Also, if you were right people would be much less excited about quantum computers (that is, the excitement might be still unjustified because quantum computer are infeasible or because they are feasible but don't solve many interesting problems, but at least there's a chance they will solve many interesting problems).

Obviously there are NP-hard optimization problems with approximate solutions that are good enough for practical applications but it means little about the existence of good enough IRL algorithms. Indeed, if we accept the fragility of value thesis, even small inaccuracies in value learning may have catastrophic consequences. Moreover, in many case there are likely to be strong theoretical limitations to approximation of NP-hard problems (PCP theorem, Unique Games Conjecture).

Finally, Impagliazzo and Levin showed that if cryptography is possible at all then there are almost uniform distributions for NP-complete problems that make them hard in the average case. Thus, hard instances are not very special and your problem has to be special in order to avoid them.

we should be able to formally define a natural class of environment that excludes them but is still sufficiently rich

I disagree. There's a lot of "no free lunch" theorems out there that in principle show various things (eg no agent can be intelligent across all environments) that in practice require very specific environments for the bad stuff to hurt the agent (ie the environment has to behave, in practice, as if it was a smarter adversarial agent that specifically hated the first agent).

Allow me to recapitulate my point.

We want to find algorithms that satisfy provable performance guarantees. A "no free lunch" theorem shows that a specific performance guarantee is impossible. Therefore we should look for other performance guarantees, either by changing the setting or changing the class of environments or doing something else.

My counterexample shows that certain natural performance guarantees are unsatisfiable. Therefore it is important to look for other natural settings / desirada. In particular I suggest one solution which seems natural and feasible, namely allowing the Student to randomize control between itself and the Teacher. This variant of IRL thereby seems qualitatively more powerful than the original.

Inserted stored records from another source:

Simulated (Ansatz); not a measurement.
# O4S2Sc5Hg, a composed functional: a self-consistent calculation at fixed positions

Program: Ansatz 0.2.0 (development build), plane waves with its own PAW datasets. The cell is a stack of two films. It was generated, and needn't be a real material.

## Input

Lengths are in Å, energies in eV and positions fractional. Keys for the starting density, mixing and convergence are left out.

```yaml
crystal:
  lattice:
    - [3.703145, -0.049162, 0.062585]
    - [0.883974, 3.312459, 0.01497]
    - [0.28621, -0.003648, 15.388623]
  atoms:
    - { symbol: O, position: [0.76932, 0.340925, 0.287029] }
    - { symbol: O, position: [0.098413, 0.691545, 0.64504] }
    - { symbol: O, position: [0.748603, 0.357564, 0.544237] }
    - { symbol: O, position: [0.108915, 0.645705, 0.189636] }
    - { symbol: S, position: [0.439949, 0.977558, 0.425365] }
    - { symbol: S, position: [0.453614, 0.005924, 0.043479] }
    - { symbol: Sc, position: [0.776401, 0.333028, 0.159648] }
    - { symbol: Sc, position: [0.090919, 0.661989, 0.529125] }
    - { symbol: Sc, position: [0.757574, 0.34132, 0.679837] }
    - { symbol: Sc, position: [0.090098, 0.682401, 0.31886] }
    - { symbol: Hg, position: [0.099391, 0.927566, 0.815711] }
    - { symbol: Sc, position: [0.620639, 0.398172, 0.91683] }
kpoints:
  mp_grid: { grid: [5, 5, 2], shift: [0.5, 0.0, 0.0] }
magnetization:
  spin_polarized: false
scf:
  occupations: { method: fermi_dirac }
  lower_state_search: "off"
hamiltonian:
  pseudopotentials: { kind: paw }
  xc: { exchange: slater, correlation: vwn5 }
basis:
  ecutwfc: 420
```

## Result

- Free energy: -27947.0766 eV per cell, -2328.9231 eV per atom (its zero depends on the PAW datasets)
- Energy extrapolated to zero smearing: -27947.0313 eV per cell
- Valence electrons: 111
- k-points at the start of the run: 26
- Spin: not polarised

Also, obviously the first counterexample constructed is always the most "adversarial" one since it's the easiest to prove. This doesn't mean that there is an algorithm that works well in most other cases. Given that we are in the AI safety business, the burden of proof is one the claim that the "bad" environment is exceptional, not vice versa. Moreover, my intuition is that this counterexample is not exceptionally bad, it's just maximally bad, i.e. in a typical scenario IRL will only be able to extract a (not 0 but also not 1) portion of the important information about the utility function. If you can prove me wrong, I will be glad to see it!